Getting great landscape (and seascape) shots takes more than just the right lens or the proper setup. In fact, the key to amazing landscape photography may actually lie in composition. A landscape photo can have remarkable clarity and ideal lighting, yet still fail short due to poor composition.
Fortunately, the composition of landscape photos is fairly simple. A standard landscape photo has three distinct “lines”: a horizon, a foreground, and an area with the subject. Balancing these lines is crucial if you want to create beautiful landscape images.
To bring these lines into balance, try composing your image according to the following rules of composition:
1. Rule of Thirds
The first and perhaps most basic principle is the rule of thirds. Simply divide your composition into three vertical and three horizontal rows to create a nine square grid. Then, try positioning any points of interest at the intersections of the grid. This arrangement helps to balance the scene and guide the viewer to the photo’s focal points.
For landscapes, it’s best to avoid setting the main subject in the dead center of the grid. Instead, counterbalance it with other elements to show off the full beauty of the scene.

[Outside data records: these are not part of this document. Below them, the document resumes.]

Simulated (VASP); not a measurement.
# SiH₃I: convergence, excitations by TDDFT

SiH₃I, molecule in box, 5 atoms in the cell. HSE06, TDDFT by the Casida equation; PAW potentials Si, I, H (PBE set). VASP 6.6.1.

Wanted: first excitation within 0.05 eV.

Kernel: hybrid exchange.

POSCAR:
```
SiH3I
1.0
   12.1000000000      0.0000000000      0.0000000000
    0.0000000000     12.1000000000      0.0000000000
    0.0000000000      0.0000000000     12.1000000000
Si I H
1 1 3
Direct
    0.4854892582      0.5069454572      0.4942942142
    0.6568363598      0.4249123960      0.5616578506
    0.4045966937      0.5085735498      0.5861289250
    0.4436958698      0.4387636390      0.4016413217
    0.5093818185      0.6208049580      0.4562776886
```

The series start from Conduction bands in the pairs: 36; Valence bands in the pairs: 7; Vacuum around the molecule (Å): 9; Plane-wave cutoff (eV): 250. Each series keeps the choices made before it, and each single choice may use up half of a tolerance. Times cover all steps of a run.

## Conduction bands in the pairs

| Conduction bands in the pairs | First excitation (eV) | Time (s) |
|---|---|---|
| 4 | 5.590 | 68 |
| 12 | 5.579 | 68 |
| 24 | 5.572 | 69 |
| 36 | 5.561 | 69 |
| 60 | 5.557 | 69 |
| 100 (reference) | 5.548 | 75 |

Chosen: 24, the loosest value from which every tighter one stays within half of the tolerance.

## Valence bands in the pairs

Another way to compose a landscape is to use elements within the scene to frame the subject. Consider the landscape paintings of artists such as Maxfield Parrish, who used boulders and tree branches to frame scenic views. This same effect can be used in landscape photography, too.
You don’t need to have a complete, four-sided frame. A partial frame can achieve the same effect. For example, rocky cliffs could frame a foggy seascape, and a shady forest could frame a snow-capped mountain.
3. Diagonals, Horizontals, and Verticals
Framing and the rule of thirds are two reliable ways to compose a photograph, but they’re not the only options. Returning to the concept of lines in landscape photography, you could play with diagonal, horizontal or vertical lines in your composition. For instance, car tracks could divide a grassy field vertically, bringing beauty into an otherwise unremarkable scene.
You can also layer lines across an image. For example, you could horizontally layer a sunrise, mountains, fog, trees, and a grassy field to create a striking landscape photo. Of course, you would need to find that scene first, but perhaps it’ll be more noticeable if you keep the concept of lines in mind.